Saturday, May 29, 2010

Old and Alone

This mornings practice I was alone, actually old (which accurately represents what I am becoming) and alone. That happens several times a year, during a snow storm I show up and nobody’s there, or a holiday weekend when everyone is doing the right thing spending time for themselves and/or their families, but I’m there.

Actually I was feeling pretty good this morning, and had spent my normal 2 hours reviewing material, notes, etc. thinking of what I might do depending on who shows up to train. Feeling pretty good is more unique than not these days. The past few years stress keeping my job, arthritis and allergy attacks, etc. have greatly diminished my ability, not my resolve or desire, just I am not anything close to what I used to be.

That means I’m getting better in some areas and falling faster in many others. I’m losing balance, much flexibility and kicking ability more often just working a piece of the technique, but a lot of my small control gets better, interesting how we change.

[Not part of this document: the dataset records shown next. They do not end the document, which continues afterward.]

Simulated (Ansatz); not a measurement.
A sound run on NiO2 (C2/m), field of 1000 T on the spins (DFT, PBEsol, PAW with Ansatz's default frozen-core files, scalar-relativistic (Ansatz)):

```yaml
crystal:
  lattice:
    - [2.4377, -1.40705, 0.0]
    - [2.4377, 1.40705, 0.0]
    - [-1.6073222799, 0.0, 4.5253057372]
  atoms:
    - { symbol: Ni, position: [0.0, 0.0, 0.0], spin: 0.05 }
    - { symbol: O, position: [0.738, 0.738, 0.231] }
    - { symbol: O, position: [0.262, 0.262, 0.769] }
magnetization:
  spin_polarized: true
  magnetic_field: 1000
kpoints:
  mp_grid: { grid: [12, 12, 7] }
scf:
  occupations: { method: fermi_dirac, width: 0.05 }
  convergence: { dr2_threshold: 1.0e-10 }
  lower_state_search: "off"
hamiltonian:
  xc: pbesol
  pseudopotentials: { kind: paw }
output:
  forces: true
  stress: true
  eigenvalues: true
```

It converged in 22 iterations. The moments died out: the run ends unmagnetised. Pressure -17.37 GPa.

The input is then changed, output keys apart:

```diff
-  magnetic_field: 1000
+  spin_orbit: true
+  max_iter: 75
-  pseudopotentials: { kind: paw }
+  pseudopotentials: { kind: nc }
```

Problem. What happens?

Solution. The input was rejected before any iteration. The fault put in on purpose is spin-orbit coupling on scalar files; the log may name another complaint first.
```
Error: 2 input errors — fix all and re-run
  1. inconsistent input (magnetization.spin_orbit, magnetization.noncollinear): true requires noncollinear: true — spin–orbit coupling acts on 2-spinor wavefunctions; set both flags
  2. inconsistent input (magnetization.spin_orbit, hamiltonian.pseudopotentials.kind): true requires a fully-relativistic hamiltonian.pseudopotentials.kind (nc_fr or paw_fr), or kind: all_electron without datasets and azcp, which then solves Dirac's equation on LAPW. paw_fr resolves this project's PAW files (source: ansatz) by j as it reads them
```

It would be easy to say I feel lousy so I better do something better than training and teaching, but that’s impossible for me, and actually even doing the little I can keeps me strong moving forward.

Being alone doesn’t scare me, it allows me the freedom to train for myself.

I started with some Tjimande drills, the 2nd half of the Yang Tai Chi form and some Yang sword work, just to warm myself up. Then realizing nobody else was showing up I began to work on material for myself.

Weapons forms: Chantan Yara No Sai, Chosen No Kama Dai, Bando’s Hidden stick, Wansu No Tonfa (solely my own), my Isshinryu tonfa kata and Sutrisno tanto drills.

Empty hand forms: Nijushiho, Gojushiho, Chinto, some Chinto work with tecchu, Kusanku, SunNuSu, Lung Le Kuen (Supple Dragon for the non-supple dude), Tomari Rohai (my version of theNakasone Seiyu lineage form) and Uechi Sanchin.

It’s interesting the more I fall upon myself I find incredible value from my work on my Yang sword practice, especially the centering alignment when I apply it to my other weapons studies.

Now by that time I was a tottering older fool, with little left for myself so I concluded with my study of Isshinryu Sanchin, full speed and natural breathing. It continues to be an energy pump for me, One time through I always feel restored and filled with vigor. This remains one of the most remarkable studies I’ve experienced.

I may be old and alone, but I sure had fun.

1 comment:

JoRoman said...

It is inspiring to know that even though we may age and not have the best of days, physically or mentally, the arts somehow always give us something to look forward to, no matter whether we may be able to do all the things we did as younger folk. I salute your enthusiasm, Victor san!